The magnetic field protects the planet from ionizing radiation from the solar wind. The zone of influence of the Earth's magnetic field in space, which extends many thousands of kilometers into space, is called the magnetosphere.
Recently a weakening of the Earth's magnetic field has been observed. Some research estimates that the Earth's magnetic field has lost about 9% of its strength in the last 200 years.
What Is the Origin of the Earth's Magnetic Field?
There are different theories about the origin of the Earth's magnetic field but none of them is definitive. However, the theory that is best accepted is that of the generation of the magnetic field by the dynamo effect.
This dynamo theory is based on the fact that a conductive material in a liquid state, when in motion, can generate a magnetic field like that of planet Earth.
The core of the Earth is made up of metallic materials in a liquid state (in particular, liquid iron and nickel) that undergo convective movements.
The early earth's magnetic field would originate from the sea of magma that is believed to have enveloped the planet. Because this magma would be subjected to very high temperature and pressure, it could generate enough electrical conductivity to generate the dynamo effect as a result of the movement of electrically charged particles.
What Are the Three Parts of the Earth's Magnetic Field?
The geomagnetic field is made up of three parts, the first two belong to the internal field and the third to the external one:
- The nuclear field is the one that is produced inside the Earth. This field changes relatively slowly and originates in the outer core by systems of electrical currents. Their contribution to the total field is greater than 94%.
- The field of the crust, generated by rocks magnetized by the nuclear field.
- The external or atmospheric field and the internal induced field. The first is generated by electric currents produced in the Earth's atmosphere by interaction of the magnetic field with the solar wind and the second by a field induced in the crust and mantle by the same currents.
What Is the Earth's Magnetic Field Like?
The Earth behaves like a giant magnet and has magnetic poles, which do not coincide with the geographic poles.
By definition, a magnetic pole is a point where the geomagnetic field generated by a magnetic dipole placed in the outer core of the earth has a direction that coincides with the axis of the dipole, that is, vertical.

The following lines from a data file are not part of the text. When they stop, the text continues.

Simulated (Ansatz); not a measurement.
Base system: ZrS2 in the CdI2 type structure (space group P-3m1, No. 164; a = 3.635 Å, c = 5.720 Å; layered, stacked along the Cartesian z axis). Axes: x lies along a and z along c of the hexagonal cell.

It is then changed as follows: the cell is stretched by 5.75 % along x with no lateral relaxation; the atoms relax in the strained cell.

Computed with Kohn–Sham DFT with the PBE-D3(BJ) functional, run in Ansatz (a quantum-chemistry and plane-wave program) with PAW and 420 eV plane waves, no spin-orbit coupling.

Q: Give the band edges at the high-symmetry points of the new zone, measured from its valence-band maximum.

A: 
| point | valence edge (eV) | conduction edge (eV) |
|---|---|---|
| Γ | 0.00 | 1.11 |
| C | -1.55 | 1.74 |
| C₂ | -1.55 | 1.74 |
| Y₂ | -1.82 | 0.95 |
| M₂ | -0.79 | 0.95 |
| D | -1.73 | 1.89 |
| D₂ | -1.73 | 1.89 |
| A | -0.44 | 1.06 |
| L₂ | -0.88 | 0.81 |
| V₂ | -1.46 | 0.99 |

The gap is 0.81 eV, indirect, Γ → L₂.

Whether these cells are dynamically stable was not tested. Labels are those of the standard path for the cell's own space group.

However, the nomenclature that defines the north and south magnetic poles is just a convention. The Earth's magnetic north and south poles have been named in association with the geographic one. However, the geographic axis and the magnetic axis do not coincide.
While the geographic poles are fixed, the magnetic ones are subject to a continuous, slow, non-constant and different displacement for each one of them.
The geographic north and south poles differ from the respective magnetic poles by almost 3000 km. The south magnetic pole is farthest from the magnetic north pole.